House - indeterminate date, Cloonamore, Co. Galway
Co. Galway |
House
Along the western edge of County Galway, within sight of the headland of Dún Dubh, a low scatter of drystone walling sits against a rock face beside a small stream.
The remains form a rough rectangle or D-shape, roughly seven metres by six, and belong to no confirmed period. No one has formally visited and recorded the site, which places it in a curious category of known-but-unexamined places, logged and noted yet never stood in front of by the people doing the logging.

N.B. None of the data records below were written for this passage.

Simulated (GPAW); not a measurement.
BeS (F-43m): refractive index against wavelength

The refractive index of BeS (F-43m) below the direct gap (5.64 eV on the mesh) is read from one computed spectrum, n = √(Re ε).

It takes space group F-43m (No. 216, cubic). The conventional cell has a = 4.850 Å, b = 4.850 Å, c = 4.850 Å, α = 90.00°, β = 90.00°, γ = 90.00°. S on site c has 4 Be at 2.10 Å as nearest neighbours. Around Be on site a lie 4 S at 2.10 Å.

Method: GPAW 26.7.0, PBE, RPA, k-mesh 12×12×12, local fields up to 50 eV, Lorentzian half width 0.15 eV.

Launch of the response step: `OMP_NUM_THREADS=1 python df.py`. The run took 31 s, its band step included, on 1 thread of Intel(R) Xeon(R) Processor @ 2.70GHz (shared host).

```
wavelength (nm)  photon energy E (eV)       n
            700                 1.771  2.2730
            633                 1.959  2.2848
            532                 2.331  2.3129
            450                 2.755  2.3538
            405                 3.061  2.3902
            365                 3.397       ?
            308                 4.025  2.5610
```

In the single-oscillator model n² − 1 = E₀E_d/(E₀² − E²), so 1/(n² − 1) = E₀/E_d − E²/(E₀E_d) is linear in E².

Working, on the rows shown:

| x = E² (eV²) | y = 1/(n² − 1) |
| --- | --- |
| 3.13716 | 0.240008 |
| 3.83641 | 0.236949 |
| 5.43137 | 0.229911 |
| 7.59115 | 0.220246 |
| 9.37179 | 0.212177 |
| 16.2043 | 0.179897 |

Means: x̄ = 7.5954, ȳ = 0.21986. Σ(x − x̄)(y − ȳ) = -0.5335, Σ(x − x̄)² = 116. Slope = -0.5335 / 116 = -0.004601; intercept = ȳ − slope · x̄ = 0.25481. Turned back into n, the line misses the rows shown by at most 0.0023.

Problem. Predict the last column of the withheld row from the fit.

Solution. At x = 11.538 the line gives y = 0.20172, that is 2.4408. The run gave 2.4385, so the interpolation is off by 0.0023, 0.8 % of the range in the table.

Drystone construction, which uses no mortar and relies entirely on the careful fitting of stones, was common across the west of Ireland for centuries and resists easy dating on form alone. What lends this particular structure a small thread of human texture is a passing reference by the antiquarian Thomas Johnson Westropp, who wrote about the area in 1911. Westropp described an "old residence" located not far from a stream and nearly opposite Roonduff, which matches the position of these remains closely enough to be considered likely the same place. Westropp was a prolific recorder of western Irish monuments in the late nineteenth and early twentieth centuries, and even a brief mention in his work places the ruin within a longer tradition of observation. About 150 metres to the north-west, a similar hut structure survives, suggesting this was not an isolated dwelling but perhaps part of a small cluster of habitation in a landscape that now reads as empty.